A field bred dog would not be even remotely competitive in a modern dog show while a show dog would be unlikely to have the speed or stamina to succeed in a field trial (Fergus, 2002).

Field-bred dogs tend to have shorter, coarser coats than the show-bred dogs. Their ears are less pendulous. Field-bred dogs are wirey and have more of a feral look than their show-bred cousins. (Fergus, 2002). The tail of the field bred dog is only docked by a few inches in comparison to the show dog to provide a "flag" for the hunter. Field-bred dogs are generally selected for nose, hunting ability, and trainability rather than appearance.

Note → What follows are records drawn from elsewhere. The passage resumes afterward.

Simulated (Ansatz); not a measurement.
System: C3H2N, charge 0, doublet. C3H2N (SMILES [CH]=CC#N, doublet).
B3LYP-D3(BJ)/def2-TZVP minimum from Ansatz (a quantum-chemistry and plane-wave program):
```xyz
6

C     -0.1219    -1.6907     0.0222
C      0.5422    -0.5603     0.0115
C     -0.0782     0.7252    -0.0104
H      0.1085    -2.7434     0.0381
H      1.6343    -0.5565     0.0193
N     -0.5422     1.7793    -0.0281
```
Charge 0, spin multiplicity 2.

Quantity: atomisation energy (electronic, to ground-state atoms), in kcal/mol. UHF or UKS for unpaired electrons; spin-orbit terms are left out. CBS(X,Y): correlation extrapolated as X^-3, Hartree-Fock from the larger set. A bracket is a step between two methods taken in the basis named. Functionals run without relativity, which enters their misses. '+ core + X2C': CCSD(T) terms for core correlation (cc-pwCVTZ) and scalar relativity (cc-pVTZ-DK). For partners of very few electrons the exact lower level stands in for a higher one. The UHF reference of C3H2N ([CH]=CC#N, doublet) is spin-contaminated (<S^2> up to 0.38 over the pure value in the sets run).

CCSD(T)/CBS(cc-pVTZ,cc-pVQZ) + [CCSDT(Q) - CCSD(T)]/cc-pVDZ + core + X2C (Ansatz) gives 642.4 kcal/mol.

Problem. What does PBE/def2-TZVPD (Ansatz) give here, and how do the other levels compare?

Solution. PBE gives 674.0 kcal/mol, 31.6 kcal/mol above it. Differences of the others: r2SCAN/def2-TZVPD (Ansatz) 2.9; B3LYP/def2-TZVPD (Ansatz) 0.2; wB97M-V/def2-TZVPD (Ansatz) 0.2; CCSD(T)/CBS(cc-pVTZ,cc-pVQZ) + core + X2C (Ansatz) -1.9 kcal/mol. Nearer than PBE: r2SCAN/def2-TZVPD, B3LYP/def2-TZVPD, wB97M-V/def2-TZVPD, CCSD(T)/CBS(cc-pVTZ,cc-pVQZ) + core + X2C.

Males in the show dog line average approximately 18 to 20 inches (45 to 50 cm) at the withers and weigh on average between 50 and 55 pounds (23 to 25 kg). Females are generally smaller, averaging closer to 40 pounds (18 kg). Show dogs have longer fur and more pendant ears, dewlaps and dangling flews. (Fergus, 2002) The tail is docked to a short stub in those countries which permit docking. They are generally more thickly boned and heavier than field-bred springers.

The coat comes in three different color combinations. Black-and-white, liver-and-white, or either of these combinations with tan markings (usually on the cheeks and above the eyes). Dogs bred for show are generally more colour than white, whereas sporting dogs tend to have more white in their coats for visibility.

Temperament of an English Springer Spaniel

The Springer is an affectionate and easy-going family dog, and its alertness and attentiveness make it the ideal hunting companion. An intelligent dog, and eager to please, a Springer is easily incorporated into a family setting. Although good with children, it tends to have a moderate to high energy level. Its long-legged build makes it among the fastest of the spaniels. It has unlimited stamina and needs plenty of activity, as much as 2 hours per day, to focus its mind and to provide substantial exercise.

Like any breed described as "good with children", a Springer Spaniel must be accustomed to children. Any dog that is not well socialised with children will not behave predictably around them. Unless trained Springers do have a tendency to jump up at people and this can lead to them knocking smaller children over.

English Springer Spaniels are playful animals; many owners find humor in their play. As with many playful dogs or hunting dogs bred as retrievers, these dogs will play with things as simple as empty plastic bottles, socks, or towels. These spaniels easily remember where such things are kept and are good at getting them out. English Springer Spaniels need a lot of regular exercise and mental stimulation for optimum mental health.

Some people say that English Springer Spaniels are like Velcro, because they want to be in the immediate vicinity of their owner. If the owner walks to the other side of a room, so does the
English Springer Spaniel. Unless trained from a young age, some may become agitated and whine if they cannot get near people that they know are nearby.
Walks alone are not enough to satisfy a Springer Spaniel they must get mental stimulation through training and games. Like most other breeds of dogs if a Springer becomes bored or stressed they can become destructive in the home environment. Young pups when teething are also known to chew
household items if they are not given teething toys. A destructive springer can chew chairs, walls, skirting boards, door frames and doors ……. Kitchen units, shoes, cuddly toys, hand bags etc etc the list is endless. You need to keep them stimulated.

Springer Spaniels are natural mud magnets, they love nothing better than swimming in stagnant ponds, throwing themselves through muddy puddles and rolling in unmentionable things!! Springer Spaniels are not for the house proud, they moult and can create a lot of muddy paw prints and dust.
Having said the downsides of owning a Springer Spaniel they can’t be all bad as a lot of people don’t stop at owning one … they go on to own two, three, four or even more at one time! Beware Springer Spaniels are addictive!